As enterprises move from running ad hoc machine learning (ML) models to using AI/ML to transform their business at scale, the adoption of ML Operations (MLOps) becomes inevitable. As shown in the following figure, the ML lifecycle begins with framing a business problem as an ML use case followed by a series of phases, including data preparation, feature engineering, model building, deployment, continuous monitoring, and retraining. For many enterprises, a lot of these steps are still manual and loosely integrated with each other. Therefore, it’s important to automate the end-to-end ML lifecycle, which enables frequent experiments to drive better business outcomes. Data preparation is one of the crucial steps in this lifecycle, because the ML model’s accuracy depends on the quality of the training dataset.

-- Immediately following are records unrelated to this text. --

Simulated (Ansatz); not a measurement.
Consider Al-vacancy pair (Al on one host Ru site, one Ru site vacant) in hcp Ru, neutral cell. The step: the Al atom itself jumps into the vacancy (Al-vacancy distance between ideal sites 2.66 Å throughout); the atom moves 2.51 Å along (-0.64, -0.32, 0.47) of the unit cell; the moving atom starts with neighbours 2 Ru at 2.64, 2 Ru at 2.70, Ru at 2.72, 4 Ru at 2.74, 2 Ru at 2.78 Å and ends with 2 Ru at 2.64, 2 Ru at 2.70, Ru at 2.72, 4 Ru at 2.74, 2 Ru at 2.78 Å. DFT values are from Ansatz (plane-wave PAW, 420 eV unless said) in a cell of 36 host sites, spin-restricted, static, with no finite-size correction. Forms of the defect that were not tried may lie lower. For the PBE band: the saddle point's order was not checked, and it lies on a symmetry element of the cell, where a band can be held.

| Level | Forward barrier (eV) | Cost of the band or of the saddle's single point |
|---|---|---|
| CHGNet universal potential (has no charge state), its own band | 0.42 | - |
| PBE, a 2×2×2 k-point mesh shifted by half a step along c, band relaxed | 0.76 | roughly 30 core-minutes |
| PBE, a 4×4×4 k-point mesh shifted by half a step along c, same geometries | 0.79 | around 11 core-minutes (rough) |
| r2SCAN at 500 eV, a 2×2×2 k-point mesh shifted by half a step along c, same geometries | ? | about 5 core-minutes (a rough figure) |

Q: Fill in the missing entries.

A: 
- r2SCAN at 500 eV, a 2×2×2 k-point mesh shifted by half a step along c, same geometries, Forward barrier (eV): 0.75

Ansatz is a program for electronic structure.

Data scientists and ML engineers spend somewhere between 70–80% of their time collecting, analyzing, cleaning, and transforming data required for model training. Amazon SageMaker Data Wrangler is a fully managed capability of Amazon SageMaker that makes it faster for data scientists and ML engineers to analyze and prepare data for their ML projects with little to no code. When it comes to operationalizing an end-to-end ML lifecycle, data preparation is almost always the first step in the process. Given that there are many ways to build an end-to-end ML pipeline, in this post we discuss how you can easily integrate Data Wrangler with some of the well-known workflow automation and orchestration technologies.
Solution overview
In this post, we demonstrate how users can integrate data preparation using Data Wrangler with Amazon SageMaker Pipelines, AWS Step Functions, and Apache Airflow with Amazon Managed Workflow for Apache Airflow (Amazon MWAA). Pipelines is a SageMaker feature that is a purpose-built and easy-to-use continuous integration and continuous delivery (CI/CD) service for ML. Step Functions is a serverless, low-code visual workflow service used to orchestrate AWS services and automate business processes. Amazon MWAA is a managed orchestration service for Apache Airflow that makes it easier to operate end-to-end data and ML pipelines.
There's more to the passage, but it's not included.